To cut a long story short, I'll share her words below:

I have spent the last seven years following four mothers who are artists. Two of them I met when they were pregnant (they also happen to be best friends) and the other two are older and have adult children. During this long and fascinating process I was given your book "The Divided Heart", which I found so powerful and moving. I have since been following your blog, which I thoroughly enjoy. Your book is incredibly inspiring and insightful. It helped me figure out the approach to my film, the interview questions over the seven years I documented these women and confirmed that I wasn't completely crazy to make a film about this topic. Thank you!

Going by the initial footage she has released, it is clear that Mary has captured something very raw and honest in her subjects -- with regards to art and mothering, but also female friendship.

As I have since told her, it never ceases to amaze me how common the issues are for women artists -- how the same feelings get expressed time and again, often with the exact same words. I also fully relate to her fear that it might be crazy to document this topic, when so many people tell you it's just a "niche" subject without any great import for the world at large.

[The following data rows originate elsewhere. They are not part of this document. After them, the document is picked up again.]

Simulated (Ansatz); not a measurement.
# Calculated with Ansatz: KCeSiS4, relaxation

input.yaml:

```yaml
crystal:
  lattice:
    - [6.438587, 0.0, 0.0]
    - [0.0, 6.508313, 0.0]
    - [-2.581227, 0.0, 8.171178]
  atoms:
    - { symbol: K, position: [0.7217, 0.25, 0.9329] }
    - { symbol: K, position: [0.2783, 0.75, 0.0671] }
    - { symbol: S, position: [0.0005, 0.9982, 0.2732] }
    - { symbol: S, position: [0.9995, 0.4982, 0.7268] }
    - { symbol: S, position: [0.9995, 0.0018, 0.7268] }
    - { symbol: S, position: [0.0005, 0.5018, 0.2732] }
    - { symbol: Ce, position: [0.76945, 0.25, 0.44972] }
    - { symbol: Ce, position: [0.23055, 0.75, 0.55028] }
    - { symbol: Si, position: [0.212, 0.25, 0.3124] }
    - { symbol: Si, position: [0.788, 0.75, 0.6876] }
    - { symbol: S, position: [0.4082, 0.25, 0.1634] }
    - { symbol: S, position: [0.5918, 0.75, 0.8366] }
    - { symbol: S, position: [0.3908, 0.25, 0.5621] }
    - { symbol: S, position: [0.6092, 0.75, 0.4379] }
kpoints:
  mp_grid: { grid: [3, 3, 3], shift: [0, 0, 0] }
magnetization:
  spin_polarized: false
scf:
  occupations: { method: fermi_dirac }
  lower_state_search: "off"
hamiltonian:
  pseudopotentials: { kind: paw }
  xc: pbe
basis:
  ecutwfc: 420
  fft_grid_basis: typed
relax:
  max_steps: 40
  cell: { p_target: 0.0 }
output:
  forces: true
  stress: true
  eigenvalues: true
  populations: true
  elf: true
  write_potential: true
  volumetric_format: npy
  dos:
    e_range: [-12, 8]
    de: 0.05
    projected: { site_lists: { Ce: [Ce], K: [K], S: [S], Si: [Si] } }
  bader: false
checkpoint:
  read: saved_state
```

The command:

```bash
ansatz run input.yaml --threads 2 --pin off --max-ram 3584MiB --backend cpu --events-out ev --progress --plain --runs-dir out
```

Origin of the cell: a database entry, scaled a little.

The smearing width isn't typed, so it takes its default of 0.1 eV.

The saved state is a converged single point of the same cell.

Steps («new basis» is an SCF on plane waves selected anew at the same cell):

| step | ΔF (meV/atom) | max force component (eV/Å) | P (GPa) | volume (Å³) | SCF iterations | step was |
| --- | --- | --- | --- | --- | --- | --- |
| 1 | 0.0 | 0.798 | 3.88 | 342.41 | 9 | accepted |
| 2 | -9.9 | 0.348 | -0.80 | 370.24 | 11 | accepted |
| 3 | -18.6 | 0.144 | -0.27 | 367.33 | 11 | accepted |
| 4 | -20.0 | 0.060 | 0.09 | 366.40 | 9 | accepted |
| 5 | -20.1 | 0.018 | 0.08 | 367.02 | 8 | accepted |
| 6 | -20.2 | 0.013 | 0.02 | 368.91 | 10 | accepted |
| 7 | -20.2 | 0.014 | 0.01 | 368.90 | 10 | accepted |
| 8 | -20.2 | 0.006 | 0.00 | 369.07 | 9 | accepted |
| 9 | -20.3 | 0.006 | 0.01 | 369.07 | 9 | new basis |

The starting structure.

It is humbling to know that The Divided Heart has reached the other side of the world and played even a small part in Mary's film.

As she continues through post-production, she is posting short clips on YouTube and her blog, touching on subjects like "What's so great about creativity?" or "Baby and sacrifice: what do you give up?".

I will endeavour to keep you posted about possible screenings of "Lost in Living" here in Australia. Till then, you can watch an extended trailer below:

17 comments:

Elisabeth said...

This is such exciting stuff, Rachel. It's wonderful that you and Mary have collaborated in this way, behind the scenes as it were, and her film clip is mesmerising.

If only we could talk more about our creative processes as women. If only there were more of a sense of its validity. I know I still get canned for wanting to lock myself away hour after hour to write and my loved ones still protest. But how else can I write?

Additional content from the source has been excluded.